For all the moves that were made this offseason, there is really only one player in the secondary expected to play a prominent role who has had to come in and learn a new defense this year. Ahkello Witherspoon at least spent the 2021 season with the team and even started games, even if he only joined the Steelers on the eve of play.
Levi Wallace, on the other hand, was only added in March as an outside free agent, coming in from Buffalo. Although this is his first time changing teams since arriving in the NFL, signing with the Bills as a college free agent in 2018, it’s not a process he sees as difficult.
“Speaking for myself, I have always been able to pick up defenses really easily”, he told Chris Adamski for the Pittsburgh Tribune-Review during the team’s spring drills. “All it is is just the terminology is a little different, but they have some unique stuff here that we didn’t do in Buffalo”.
The fifth-year cornerback has not previously elaborated in detail on some of the differences that he has seen in the scheme of Mike Tomlin and Teryl Austin in Pittsburgh in comparison to what he had grown accustomed to running up in Buffalo. He has rather just pointed out that it’s different.
“The Bills, I was in that same defense for four years and I could run that like with my eyes closed, so it’s challenging, but it it’s fun at the same time. Just learning new plays”, he said back in May. He also said a couple of weeks after that that “learning defenses comes natural to me”, and that it’s just down to learning new terminology. He even went so far as to say that there are “no new defenses, it’s just how people play it and the terminology”.

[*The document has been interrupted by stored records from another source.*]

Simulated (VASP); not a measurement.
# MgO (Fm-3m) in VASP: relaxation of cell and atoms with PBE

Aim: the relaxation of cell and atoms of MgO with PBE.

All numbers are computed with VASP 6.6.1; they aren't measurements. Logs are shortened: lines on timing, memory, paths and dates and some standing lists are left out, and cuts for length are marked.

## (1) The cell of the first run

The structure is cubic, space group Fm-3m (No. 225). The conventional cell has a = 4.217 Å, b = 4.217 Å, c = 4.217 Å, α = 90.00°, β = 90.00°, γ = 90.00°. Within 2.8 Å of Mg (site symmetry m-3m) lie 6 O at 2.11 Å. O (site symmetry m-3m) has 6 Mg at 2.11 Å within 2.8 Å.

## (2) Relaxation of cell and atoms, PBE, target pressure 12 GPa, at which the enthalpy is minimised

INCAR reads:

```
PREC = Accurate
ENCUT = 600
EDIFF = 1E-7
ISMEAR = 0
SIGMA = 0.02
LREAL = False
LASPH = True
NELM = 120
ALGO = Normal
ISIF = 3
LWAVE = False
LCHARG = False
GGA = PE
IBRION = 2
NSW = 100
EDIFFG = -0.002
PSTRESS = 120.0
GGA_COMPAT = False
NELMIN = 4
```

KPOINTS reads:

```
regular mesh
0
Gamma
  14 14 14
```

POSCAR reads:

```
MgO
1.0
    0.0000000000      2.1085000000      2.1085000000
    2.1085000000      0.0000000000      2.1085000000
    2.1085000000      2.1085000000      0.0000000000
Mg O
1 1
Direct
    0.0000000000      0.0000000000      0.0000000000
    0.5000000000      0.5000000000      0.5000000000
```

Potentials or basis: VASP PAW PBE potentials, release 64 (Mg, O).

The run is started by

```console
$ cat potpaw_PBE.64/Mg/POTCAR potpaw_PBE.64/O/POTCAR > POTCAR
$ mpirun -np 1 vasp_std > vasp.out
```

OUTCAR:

Of course, there aren’t a ton of innovations annually in the NFL. Every system everybody is playing around the league is a system that has been played 100 times before, so it’s not as though anybody is learning anything that nobody has ever seen before.
Wallace is a student of the game, somebody who embraces film work, so he has come to be familiar with defenses of all shades, even ones he himself hasn’t personally played in. And of course, any scheme will employ principles from others when the situation calls for it.
He’s not going to be asked to do anything he hasn’t done before or doesn’t know how to do. It’s more about how it all comes together and what those things are being called. The bigger aspect is learning to play with a new set of teammates, but he seems to be meshing well with the group that he’s in now—and it helps having college teammate Minkah Fitzpatrick there, as well.